More involved aggregation scenarios entail the linking of parameter objects with security filters to implement more granular access restrictions for the system. It is significant to note that the object repository takes advantage of clustering, load balancing, and scalability technologies inherent to some existing enterprise applications, such as Crystal Enterprise, sold by Business Objects Americas, Inc., San Jose, Calif. The repository is not single file based and is capable of housing functions, text, images, and other objects (outside of metadata specific objects). The implementation makes it possible for a metadata services solution to achieve a level of scaling well beyond what is offered by existing solutions.
The metadata service technique of the invention makes it possible for administrators to cross heterogeneous data sources: OLAP, relational, flat file, and most other underlying data stores can be mapped collectively to provide users with a universal data access framework. It is important to note again that the technique of the invention does not produce data. In other words, the technique of the invention does not aggregate corporate data stores into a proprietary, unified repository. Rather, it serves as a lens to provide a view of the corporate information landscape. That is, it establishes only an abstract data structure that, in essence, is a structured summary of the source data.
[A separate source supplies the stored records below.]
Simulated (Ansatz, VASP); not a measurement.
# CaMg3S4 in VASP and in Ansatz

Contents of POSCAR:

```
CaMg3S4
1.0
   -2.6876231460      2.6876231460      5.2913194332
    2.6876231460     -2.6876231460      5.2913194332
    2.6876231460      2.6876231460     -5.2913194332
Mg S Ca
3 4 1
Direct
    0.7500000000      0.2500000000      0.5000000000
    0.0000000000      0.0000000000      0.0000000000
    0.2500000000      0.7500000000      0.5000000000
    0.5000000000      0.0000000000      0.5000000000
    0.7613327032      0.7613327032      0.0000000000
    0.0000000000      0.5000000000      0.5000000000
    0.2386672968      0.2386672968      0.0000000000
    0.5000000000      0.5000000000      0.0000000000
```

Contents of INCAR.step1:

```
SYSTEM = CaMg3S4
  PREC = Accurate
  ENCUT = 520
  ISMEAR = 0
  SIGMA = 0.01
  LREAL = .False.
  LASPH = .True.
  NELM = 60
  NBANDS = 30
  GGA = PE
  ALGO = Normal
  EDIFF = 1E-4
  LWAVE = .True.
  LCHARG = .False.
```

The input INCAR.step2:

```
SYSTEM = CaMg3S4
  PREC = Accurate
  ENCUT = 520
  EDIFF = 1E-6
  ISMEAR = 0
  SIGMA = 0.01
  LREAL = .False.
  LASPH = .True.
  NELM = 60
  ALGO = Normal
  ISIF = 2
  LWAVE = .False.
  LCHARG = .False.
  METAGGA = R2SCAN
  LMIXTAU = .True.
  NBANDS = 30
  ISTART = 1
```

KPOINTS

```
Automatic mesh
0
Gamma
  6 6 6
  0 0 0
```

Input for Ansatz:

A key differentiating feature of the methodology of the invention is that it does not impose any constraints on the shape of a resultant data map. Instead, the system automatically and dynamically determines the best shape of data based upon the query. More traditional business intelligence vendor solutions restrict data abstractions to either multi-dimensional or relational data sets, but not both, and the option to choose otherwise is generally not available given the underlying architecture of such systems.
The invention provides a vehicle for the effective abstraction of an organization's disparate data sources. In addition, the invention provides a robust data security module, which makes it possible to easily define row and column restrictions for aggregate data views. The invention also unifies relational and OLAP data models and therefore provides universal data access, regardless of the underlying data source.
The invention allows corporate users to bring together data from multiple data collection platforms across application boundaries so that the differences in data resolution, coverage, and structure between collection methods are eliminated. In addition, it is now possible for users to add any necessary business context to the aggregated data abstraction, including consistent definitions of corporate hierarchy or customer information.
As shown in
The metadata view module 100 defines a hierarchy of objects used by content designers to affect the retrieval of all required data from an organization's data stores. The following discussion illustrates the operation of the metadata view module 100.
Data connections, implemented with the data connection module 312, specify and define the underlying data sources. They are, for example, connection objects to both relational and OLAP sources. Each data connection object contains information that describes the physical data source, such as the server and data being accessed, the logon credentials (optional), and the type of server being accessed.
A dynamic data connection, also implemented with the data connection module 312, is a collection of pointers to various data connections. An administrator or user is able to select the data connection or data connections to use through a parameter. This means that a report can point to a different underlying data source based on user name, locale, or via a user defined parameter.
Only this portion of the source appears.